TL;DR
Google’s TacticAI predicts football plays 8 seconds ahead. Liverpool experts preferred its tactics 90% of the time. Palmeiras is the first club using it in live play.
Google DeepMind built an AI that can predict football plays before they happen. TacticAI uses geometric deep learning to model player movement, forecast dynamics up to eight seconds into the future, and recommend tactical adjustments, all from broadcast-style visual data. Brazilian club Palmeiras is the first to use it for live open-play analysis.
The system was originally developed with Liverpool FC and validated through a qualitative study with the club’s football experts. They compared TacticAI’s recommended tactical setups against real match configurations. The experts preferred the AI’s suggestions 90% of the time. The published research, in Nature Communications, showed TacticAI also outperformed existing models in predicting corner kick receivers and whether a shot would follow.
The Palmeiras partnership, announced at Google’s Brasil event on June 10, marks a significant step. TacticAI was previously limited to set-piece analysis, specifically corner kicks. Palmeiras is the first club to use it for open-play dynamics. The club’s data science team uses a drag-and-drop interface to virtually reposition players and observe how changes affect the collective behaviour of both their team and the opponent.
That means a coach can ask: what happens if we push the left back five metres higher? TacticAI simulates the downstream effect on the entire defensive structure. It quantifies tactical options that were previously gut feeling. Google also partnered with Brazil’s football confederation CBF to use AI in World Cup preparation.
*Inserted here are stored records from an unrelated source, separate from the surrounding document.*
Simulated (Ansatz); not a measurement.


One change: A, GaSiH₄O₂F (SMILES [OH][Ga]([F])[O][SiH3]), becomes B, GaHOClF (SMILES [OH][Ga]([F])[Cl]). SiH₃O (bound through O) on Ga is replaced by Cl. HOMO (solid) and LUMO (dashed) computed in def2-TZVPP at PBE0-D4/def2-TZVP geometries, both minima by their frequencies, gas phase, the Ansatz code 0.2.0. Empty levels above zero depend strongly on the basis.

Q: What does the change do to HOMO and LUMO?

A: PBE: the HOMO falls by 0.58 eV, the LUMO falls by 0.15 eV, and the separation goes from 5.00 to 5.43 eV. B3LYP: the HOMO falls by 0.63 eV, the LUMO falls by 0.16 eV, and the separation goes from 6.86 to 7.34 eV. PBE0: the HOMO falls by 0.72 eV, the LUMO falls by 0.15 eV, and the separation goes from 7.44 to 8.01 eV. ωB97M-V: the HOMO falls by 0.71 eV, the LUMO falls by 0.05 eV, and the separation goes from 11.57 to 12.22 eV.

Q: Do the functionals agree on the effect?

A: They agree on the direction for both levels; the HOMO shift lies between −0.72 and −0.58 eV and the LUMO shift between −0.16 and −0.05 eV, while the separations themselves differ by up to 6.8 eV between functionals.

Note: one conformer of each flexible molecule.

The underlying technology has applications well beyond sport. Predicting coordinated movement from visual data is the same problem autonomous robots, traffic systems, and logistics planners need to solve. TacticAI’s geometric deep learning approach, which treats players as nodes in a dynamic graph and models their spatial relationships, is architecturally closer to physical AI systems than to a standard language model.
Football has been slower than other sports to adopt AI-driven tactics. Baseball has Statcast. Basketball has Second Spectrum. Football’s continuous, 22-player dynamics make it harder to model. TacticAI’s 90% expert preference rate suggests the gap is closing, and the growing role of AI in professional sport is moving from analytics in the background to tactical recommendations on the sideline.